ZipOutputStream

E

Erik

ZipOutputStream: if I put an uncompressed file named "mimetype" into
the zip and the content of the file is "application/html+zip", there
are 5 bytes between the filename and the content:

01 14 00 EB FF

Normally (in Winzip), uncompressed content immediately follows the
filename, shows WinZIP. What are those 5 bytes for and how can I do
things the WinZIP way ?
In other words, I want to get rid of those 5 bytes when building my
ZIP file.
Is there some setting for this in the class ?
 
E

Erik

Some additional info from WinZIP about the Java-generated zip file:


Central directory entry PK0102 (4+42): #1
======================================
part number in which file begins (0000): 1
relative offset of local header: 0 (0x00000000)
bytes
version made by operating system (00): MS-DOS, OS/2, NT
FAT
version made by zip software (20): 2.0
operat. system version needed to extract (00): MS-DOS, OS/2, NT
FAT
unzip software version needed to extract (20): 2.0
general purpose bit flag (0x0008) (bit 15..0): 0000.0000
0000.1000
file security status (bit 0): not encrypted
extended local header (bit 3): yes
compression method (08): deflated
compression sub-type (deflation): normal
file last modified on (0x00003c39 0x0000b52a): 2010-01-25
22:41:20
32-bit CRC value: 0x2cab616f
compressed size: 25 bytes <<====
uncompressed size: 20 bytes
length of filename: 8 characters
length of extra field: 0 bytes
length of file comment: 0 characters
internal file attributes: 0x0000
apparent file type: binary
external file attributes: 0x00000000
non-MSDOS external file attributes: 0x000000
MS-DOS file attributes (0x00): none
Current Location part 1 offset 1369563
filename:mimetype
 
E

Erik

problem solved. This is how it must be done:

public void create(ArrayList<FileItem> list,String path, String
fileName) {

// Create a buffer for reading the files
byte[] buf = new byte[1024];
System.out.print("Create " + fileName + ": ");
try {

ZipOutputStream out = new ZipOutputStream(new
FileOutputStream(path + fileName));
out.setMethod(ZipOutputStream.DEFLATED); // file mimetype
must be uncompressed
out.setLevel(Deflater.DEFAULT_COMPRESSION);
// Compress the files
for (FileItem fi : list) {
String fn = fi.dir + fi.fileName;

FileInputStream in = new
FileInputStream(root.getPath() + "\\" + fn);

// Add ZIP entry to output stream.
ZipEntry z = new ZipEntry(fn);
if (fn.equals("mimetype")) {

z.setMethod(ZipOutputStream.STORED); // file
mimetype must be uncompressed
// These three MUST be set. However, I think they may be set to
anything...
z.setSize(20); // length of data
z.setCompressedSize(20);
z.setCrc(0x2cab616f);
}
else {
z.setMethod(ZipOutputStream.DEFLATED);
}

out.putNextEntry(z);

// Transfer bytes from the file to the ZIP file
int len;
while ((len = in.read(buf)) > 0) {
out.write(buf, 0, len);
}

// Complete the entry
out.closeEntry();
in.close();

}

// Complete the ZIP file
out.close();
System.out.println("OK.");
}
catch (IOException e) {
System.out.println(e.getMessage());
}
}
 
R

Roedy Green

ZipOutputStream: if I put an uncompressed file named "mimetype" into
the zip and the content of the file is "application/html+zip", there
are 5 bytes between the filename and the content:

ZIP format goes back to the DOS days. Originally file names were
ASCII. I suspect there is some kludge in effect for filenames with a
"weird" character like +, rather than simple UTF-8.

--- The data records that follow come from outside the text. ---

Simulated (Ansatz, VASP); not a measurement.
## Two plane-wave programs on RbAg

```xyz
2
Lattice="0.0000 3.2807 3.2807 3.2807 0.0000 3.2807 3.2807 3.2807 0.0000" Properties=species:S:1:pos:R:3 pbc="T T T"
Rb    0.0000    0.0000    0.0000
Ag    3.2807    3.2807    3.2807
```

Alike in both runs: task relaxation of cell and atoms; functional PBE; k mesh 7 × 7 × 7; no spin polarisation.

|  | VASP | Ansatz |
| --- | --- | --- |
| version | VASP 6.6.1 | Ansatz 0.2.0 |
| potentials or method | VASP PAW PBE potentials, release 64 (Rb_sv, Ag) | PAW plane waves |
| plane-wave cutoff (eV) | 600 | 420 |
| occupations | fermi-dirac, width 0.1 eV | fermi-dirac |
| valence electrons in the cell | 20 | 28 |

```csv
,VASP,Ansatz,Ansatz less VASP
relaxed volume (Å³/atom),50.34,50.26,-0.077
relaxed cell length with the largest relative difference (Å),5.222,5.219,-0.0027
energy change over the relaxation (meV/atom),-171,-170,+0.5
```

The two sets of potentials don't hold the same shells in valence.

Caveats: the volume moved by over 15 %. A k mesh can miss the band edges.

The ZIP format is documented at PkZip.com. See
http://mindprod.com/jgloss/zip.html

You might learn something looking at Sun's code. It may be native at
the low level though.

WinZip people relatively recently started supporting Unicode
filenames. I don't know how they are encoded internally.
 
R

Roedy Green

file last modified on (0x00003c39 0x0000b52a): 2010-01-25

One problem with ZIP format that bedevils me is that when you put a
file into a zip, then restore it, the timestamp can be out by up to 2
seconds! The restored file looks like a DIFFERENT version of the file.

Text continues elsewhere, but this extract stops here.